Tyrrell directs the production, casting it with local performers he has been closely associated with over the years. With a close-cropped gray coif, Dimon is particularly apt as Doris, amusingly puzzled by the eccentric strangers she meets, pragmatic at all times if unsure what lies ahead, rationalizing her actions which, after all, do amount to kidnapping. Small is not a very versatile actor, but when the role is right for him, as it is with cranky Frank, he shines.
The supporting players are all a stitch, especially Fridh as a vegan butcher and supremely difficult Izzy and Stabile doing quick-changes between an understanding, but increasingly exasperated cop and Izzy’s husband Gerard, overly eager to make peace between parents and daughter. Also delicious is Gioia as a play-the-angles Floridian and a spaced-out tour guide at the Truman Little White House in Key West.
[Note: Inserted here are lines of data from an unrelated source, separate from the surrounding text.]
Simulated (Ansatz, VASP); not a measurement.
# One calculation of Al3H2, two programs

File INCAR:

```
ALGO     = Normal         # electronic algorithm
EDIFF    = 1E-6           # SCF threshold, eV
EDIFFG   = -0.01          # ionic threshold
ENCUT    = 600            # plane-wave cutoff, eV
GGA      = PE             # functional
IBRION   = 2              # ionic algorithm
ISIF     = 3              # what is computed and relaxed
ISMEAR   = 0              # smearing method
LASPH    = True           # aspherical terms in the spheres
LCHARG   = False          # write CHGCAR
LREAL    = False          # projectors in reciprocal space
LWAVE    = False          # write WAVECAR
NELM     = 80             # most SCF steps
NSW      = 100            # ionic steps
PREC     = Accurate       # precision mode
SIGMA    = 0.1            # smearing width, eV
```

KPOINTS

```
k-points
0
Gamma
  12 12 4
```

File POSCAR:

Scenic designer Michael McClain does a lot with the cramped quarters of Theatre Lab’s space, rolling out set pieces from behind a slide-away Florida postcard background. Dawn C. Shamburger’s costumes are regional gems and Matt Corey’s sound helps to situate the on-the-move action.
In a larger, less design-limited theater, Most Wanted would probably be able to breathe a bit more, but Tyrrell’s production puts the emphasis on the words, as he has for over a quarter-century. Here’s hoping his world premiere of the play fosters others to mount it, and here’s hoping it encourages Sagal to get back to writing plays.
MOST WANTED, FAU Theatre Lab, Parliament Hall, 777 Glades Road, Florida Atlantic University campus, Boca Raton. Through Sunday, Dec. 17. $35. 561-297-6124.